Who doesn’t like a checklist? It helps ensure you’ve got all the details covered. To aid your CCPA regulatory compliance in readiness for January 2020, we have put together this checklist.
Is Your Business Affected?
This is the first thing you want to tick off your checklist. After all, if your business is not affected, you have no business making your business compliant. That said, your business will most likely be affected when you consider that California makes for 12% of the US population and hosts several of the world’s largest tech companies.
How is the data collected? Who manages the data collected? What categories of data are collected? What purposes are the data collected used? Answering these questions will produce a data map, record or inventory that helps businesses pinpoint where their obligations arise and how to meet them.
Create Consumer Accessibility Options
Provide several options through which consumers can contact you whenever they wish to exercise their rights like a request for access or deletion. Examples include a toll-free number, email and even in-person meetings at your business offices. We have two posts on consumer rights under the CCPA on this blog.

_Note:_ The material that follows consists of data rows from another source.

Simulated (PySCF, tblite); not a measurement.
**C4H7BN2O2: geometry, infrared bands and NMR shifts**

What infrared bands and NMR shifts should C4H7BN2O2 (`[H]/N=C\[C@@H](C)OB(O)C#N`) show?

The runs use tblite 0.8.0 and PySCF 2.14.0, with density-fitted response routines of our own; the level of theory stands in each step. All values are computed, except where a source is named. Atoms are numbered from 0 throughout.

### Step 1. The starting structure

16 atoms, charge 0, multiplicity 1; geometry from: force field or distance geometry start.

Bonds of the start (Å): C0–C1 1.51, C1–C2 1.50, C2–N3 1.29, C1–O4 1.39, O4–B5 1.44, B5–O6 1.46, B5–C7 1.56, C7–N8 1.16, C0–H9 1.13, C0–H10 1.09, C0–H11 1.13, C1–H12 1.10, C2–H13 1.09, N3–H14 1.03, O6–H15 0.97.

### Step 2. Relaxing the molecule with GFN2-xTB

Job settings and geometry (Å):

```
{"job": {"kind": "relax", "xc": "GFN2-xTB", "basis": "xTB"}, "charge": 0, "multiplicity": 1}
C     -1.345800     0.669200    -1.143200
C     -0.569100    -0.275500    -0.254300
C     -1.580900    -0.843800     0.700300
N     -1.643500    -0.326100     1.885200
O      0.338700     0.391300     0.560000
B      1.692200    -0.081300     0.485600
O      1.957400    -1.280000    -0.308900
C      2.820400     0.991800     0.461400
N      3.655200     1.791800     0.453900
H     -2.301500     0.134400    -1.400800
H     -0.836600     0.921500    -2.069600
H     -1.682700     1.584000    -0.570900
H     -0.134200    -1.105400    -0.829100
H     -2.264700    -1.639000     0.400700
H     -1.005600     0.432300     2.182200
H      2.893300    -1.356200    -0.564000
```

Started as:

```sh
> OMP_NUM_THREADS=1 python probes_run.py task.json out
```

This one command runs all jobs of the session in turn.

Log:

Incorporate an Identity Verification System
This is essential both for consumer data protection and access. It will also help in automating certain rights and requests. A consumer who can verify their ownership of data can also proceed to exercise their rights, for example, to deletion on their own.
Installing an Opt-Out or Opt-In Button
Let consumers decide if they want their data sold to third parties by giving them this button. Moreover, this helps you reduce notices that need to be sent during a sale. This consent button especially applies to minors, below 13, through their parents. While 13-16 must give direct consent.
Determine Whether Management of Consumer Data Involving Third Parties Amounts to ‘Sale’
The definition of sale under the CCPA is a broad one. All third party relations will need to be assessed.
Implement Training Programs
It is famously said that humans are the weakest links in the chain of security and protection. Equipping staff, including those who do not handle consumer’s data, with requisite knowledge will go a long way in ensuring compliance at, during and after collection of data.